Metrics

MESUR metrics: counts and networks.

MESUR investigates an array of possible impact metrics that includes not only frequency-based metrics (citation and hit counts), but also network-based metrics such as those employed in social network analysis and web search engines, e.g. Google’s PageRank uses the web hyperlink structure to rank web pages. To rank journals according to network-based metrics of impact, we need journal networks. Journal networks can be created by connecting individual journals on the basis of a chosen relationship.

Citation networks.

Doing so is relatively straightforward for a citation relationship as citation databases such as Thomson Scientific's Journal Citation Records list the number of citations that point from one journal to another. Each row in the list represents a connection between a given pair of journals, and the number of citations indicates the strength of their connection. A journal citation network results when all connections are taken into account. This approach has been extensively applied in other efforts to map science on the basis of journal citation data.

Usage networks.

Usage networks are created differently. Usage data is not expressed as a list of journal-to-journal connections, but as a flat, time-sequential list of article-level usage events from which journal connections must be derived. MESUR determines these journal connections using a process that is commonly employed by online recommender services such as Amazon.com and Netflix (i.e.~"you may also be interested in these items"). The assumption at the basis of these systems is that the degree to which any pair of items is related is a function of the frequency by which users jointly purchase, download, or access them. This relationship is known as usage co-occurrence, and it is used to create MESUR's journal usage networks. However, since the MESUR usage data doesn't identify individual users, usage co-occurrence was reformulated in terms of sessions, indicated by anonymized session identifiers: the degree of relationship between any pair of journals is a function of the frequency by which they are jointly accessed within user sessions. The figure above illustrates this process. Within a usage data set, usage events are grouped according to the session in which they occur. This allows determining how frequently a given pair of journals is accessed within the same session. This frequency determines the strength of the connection between this particular pair of journals. The connections thus extracted for each pair of journals can then be combined to form a journal usage network.
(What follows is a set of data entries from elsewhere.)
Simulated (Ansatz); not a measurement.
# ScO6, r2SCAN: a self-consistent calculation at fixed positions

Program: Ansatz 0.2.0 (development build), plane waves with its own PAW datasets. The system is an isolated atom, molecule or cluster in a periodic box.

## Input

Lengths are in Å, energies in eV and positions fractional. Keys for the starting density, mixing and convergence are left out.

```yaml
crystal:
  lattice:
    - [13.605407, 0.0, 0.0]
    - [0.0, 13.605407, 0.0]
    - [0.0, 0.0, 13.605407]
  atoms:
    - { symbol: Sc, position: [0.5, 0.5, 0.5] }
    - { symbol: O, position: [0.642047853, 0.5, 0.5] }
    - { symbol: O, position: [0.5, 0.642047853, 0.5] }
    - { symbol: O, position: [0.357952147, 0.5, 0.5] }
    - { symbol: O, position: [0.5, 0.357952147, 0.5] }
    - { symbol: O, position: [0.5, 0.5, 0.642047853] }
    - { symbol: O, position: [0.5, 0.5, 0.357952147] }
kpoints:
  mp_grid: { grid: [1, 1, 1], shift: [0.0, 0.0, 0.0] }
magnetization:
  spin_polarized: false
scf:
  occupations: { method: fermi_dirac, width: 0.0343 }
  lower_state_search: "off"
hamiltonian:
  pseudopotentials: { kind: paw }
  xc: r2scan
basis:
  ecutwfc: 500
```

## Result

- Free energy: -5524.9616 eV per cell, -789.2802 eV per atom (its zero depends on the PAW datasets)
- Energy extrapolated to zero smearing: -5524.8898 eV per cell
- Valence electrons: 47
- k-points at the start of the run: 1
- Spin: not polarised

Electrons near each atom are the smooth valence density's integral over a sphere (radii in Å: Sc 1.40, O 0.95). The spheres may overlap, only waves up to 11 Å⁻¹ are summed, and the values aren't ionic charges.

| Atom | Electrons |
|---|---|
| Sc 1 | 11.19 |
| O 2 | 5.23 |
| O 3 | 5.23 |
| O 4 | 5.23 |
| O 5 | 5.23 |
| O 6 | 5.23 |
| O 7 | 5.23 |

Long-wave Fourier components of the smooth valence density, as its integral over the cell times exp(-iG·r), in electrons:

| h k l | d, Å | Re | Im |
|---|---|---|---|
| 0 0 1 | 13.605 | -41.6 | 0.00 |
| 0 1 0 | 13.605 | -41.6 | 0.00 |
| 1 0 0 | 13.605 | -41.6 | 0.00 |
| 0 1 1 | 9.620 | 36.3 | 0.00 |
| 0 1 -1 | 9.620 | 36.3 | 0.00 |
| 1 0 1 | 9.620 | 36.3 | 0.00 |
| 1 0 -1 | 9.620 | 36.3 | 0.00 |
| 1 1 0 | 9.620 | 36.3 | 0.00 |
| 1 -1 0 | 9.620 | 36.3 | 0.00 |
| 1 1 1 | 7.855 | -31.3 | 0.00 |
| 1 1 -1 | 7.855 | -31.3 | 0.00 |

For the usage and citation networks in the MESUR databases, we have at this point calculated a preliminary set of different “impact” metrics as a proof of principle. We are expanding this initial set in our research program.

Some metrics are network-based, others are based on frequency. This is the list of names for the metrics we calculated organized by the general type of metric. Each metric is preceded by an abbreviation we commonly use in publication. Each metric, except the Thomson Scientific Impact Factor, was calculated for both MESUR’s usage and citation data, leading to a total of 23 usage-based metric, 23 citation-based metrics and the Thomson Scientific Impact Factor.

Degree ~ popularity indicated by number of links/connections:

1) ID: In-degree (Number of links pointing to journal)

2) WID: Weighted In-Degree (Sum of link weights pointing to journal)

3) IE: In-Degree Entropy (Entropy of link weight distribution pointing to journal)

4) OD: Out-degree (Number of links pointing from journal)

5) WOD: Weighted Out-degree (Sum of link weights pointing from journal)

6) OE: Out-degree entropy (Entropy of link weight distribution pointing from journal)

7*) IF: Journal Impact Factor (Thomson Scientific’s Impact Factor)

Shortest Path ~ network distance and “power” positions:

8) UBW: Unweighted Betweenness centrality

Frequency by which journal sits on shortest path between any pair of journal,

shortest path calculation ignore link weights

9) WBW: Weighted Betweenness centrality

Frequency by which journal sits on shortest path between any pair of journal,

shortest path calculation takes into account link weights

10) UBW-UN: Unweighted Betweenness centrality un-normalized

Same as above, but frequency un-normalized by size of connected component

11) WBW-UN: Weighted Betweenness centrality un-normalized

Same as above, but shortest path calculation takes into account link weights

12) UCL: Unweighted Closeness centrality:

Average length of shortest path between journal and all other nodes,

calculation of shortest path does not take into account link weights

13) WCL: Weighted Closeness centrality

Same as above but shortest path calculation takes into account link weights

14) UCL-UN: Unweighted Closeness Un-normalized

Same as above, but un-normalized by size of connected component

15) WCL-UN: Weighted Closeness Un-normalized

Same as above but shortest path calculation takes into account link weights

16) UNM: Unweighted Newman’s “load”

Newman’s version of betweenness, also referred to as load. See Newman (2005), A measure of betweenness centrality based on random walk. Social Networks, 27(1), 39-54.)

Shortest paths do not take into account link weights.

17) WNM: Weighted Newman’s “load”

Same as above but link weights are taken into account

18) UNM-UN: Unweighted Newman’s “load” Un-normalized

Same as above, but un-normalized by size of connected component

19) WNM-UN: Weighted Newman’s “load” Un-normalized

Same as above, but un-normalized by size of connected component

Random Walk ~ prestige given by random walk simulations on network:

20) PR: Particle Swarm’s PageRank

calculated by Marko A. Rodriguez’s Particle Swarm method